The maximum (useful) delay time is hard to define. The output becomes more and more crunchy as the clock frequency goes down because the number of samples per second taken from the original signal decreases as the clock frequency is reduced. But this is only one aspect. Indeed several effects occur simultaneously:

kind of bit crunching because of the increasing time between samples taken from the audio signal
aliasing effect as the sample rate becomes less than twice the max. audio frequency
BBD losses: the BBDs are not specified for clock frequencies less than 10 kHz (this value is valid for both 1024 and 2048 stage BBDs). The BBDs can be treated like a chain of sample&hold units with very small capacitors (the capacitors are integrated on the BBD chip). Clock frequencies below 10kHz cause voltage losses as the holding times of the S&Hs are no longer sufficient to pass on the voltages to the succeeding stage without errors/losses.

A-188-2 is another module that is based on a so-called Bucket Brigade Device (BBD). If you are not familiar with BBDs please refer to the A-188-1. There you can find some details about this special type of circuits.

The main difference between A-188-1 and A-188-2 is the type of BBD circuit that leads to completely different module principles and sounds. The A-188-1 uses different single BBD chips with one signal input and one signal output only. In contrast the A-188-2 uses as so-called tapped BBD that has available six outputs – the so-called taps after the BBD stages 396, 662, 1194, 1726, 2790 and 3328. In the A-188-2 we use this special BBD circuit (MN3011) to obtain these module features:

The module has available two separate mixing sub-units. For both mixers the levels and polarities of each BBD output can be adjusted to obtain two different mixtures of the BBD outputs. A new type of potentiometers with center detent and center terminal is used for the BBD mixing controls to have a better feel for the neutral position. Each mixer has a wet/dry control at its output that allows choosing between the pure input signal (original), the BBD mix or anything in between. The two outputs can be treated as stereo outputs but it is also possible to use one of the outputs for other applications (details in the next paragraph).

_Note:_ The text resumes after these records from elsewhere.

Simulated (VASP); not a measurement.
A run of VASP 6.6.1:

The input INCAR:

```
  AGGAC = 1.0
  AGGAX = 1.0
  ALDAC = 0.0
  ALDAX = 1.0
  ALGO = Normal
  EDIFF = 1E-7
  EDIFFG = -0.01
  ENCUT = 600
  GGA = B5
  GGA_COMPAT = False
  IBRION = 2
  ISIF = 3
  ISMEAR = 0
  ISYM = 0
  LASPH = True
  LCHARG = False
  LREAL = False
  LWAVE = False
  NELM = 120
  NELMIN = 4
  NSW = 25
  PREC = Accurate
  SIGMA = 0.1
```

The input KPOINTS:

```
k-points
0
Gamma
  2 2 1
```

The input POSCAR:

The A-188-2 has a feedback section available that is very similar to the one in the A-188-1. But as we now have 6 different BBD outputs available 6 different feedback types are possible. The feedback input socket is normalled to the “396” output (not to “1194” as shown in the scheme, the front panel is correct). But by patching the feedback socket to any of the single output sockets another BBD tap can be used for the feedback to obtain different sounds. Even external feedback processing is possible (e.g. with a VCA for voltage controlled feedback). The feedback control has polarizer function, i.e. the neutral position is at the center. Left from the center the feedback signal is subtracted from the input signal, right from the center it’s added (negative/positive feedback). Even for this potentiometer the new version with center detent is used.
A special feedback can be obtained if one of the mix outputs is used for the feedback function. In this case for each tap the positive or negative feedback share can be adjusted. This leads to multiple peaks and/or notches in the frequency response of the module.

For each tap of the BBD a separate output socket is available. These sockets can be used for changing the feedback loop – as mentioned above -, for voltage controlled mixing of the taps – e.g. with the voltage controlled mixer A-135 or other applications that require access to each single tap.

The A-188-2 uses the same high speed VCO (HSVCO) for the BBD clock as the A-188-1. The clock and consequently the delay time can be controlled manually (delay control) and by the two control voltage inputs CV1 and CV2. The sensitivity of CV1 is approximately 1V/oct. CV2 is equipped with a polarizer (a new type of potentiometers with center detent). The HSVCO has a clock output available that is normalled to the clock input socket. These sockets can be used to link different BBD modules and to run them with the same clock. But even other applications with frequency dividers (e.g. A-163) or PLL (e.g. A-196) are conceivable. A voltage composed of the manual delay control, CV1 and CV2 is available at the CV out socket, e.g. to control an external clock suppression filter as the A-188-2 is not equipped with such a filter (same as for the A-188-1).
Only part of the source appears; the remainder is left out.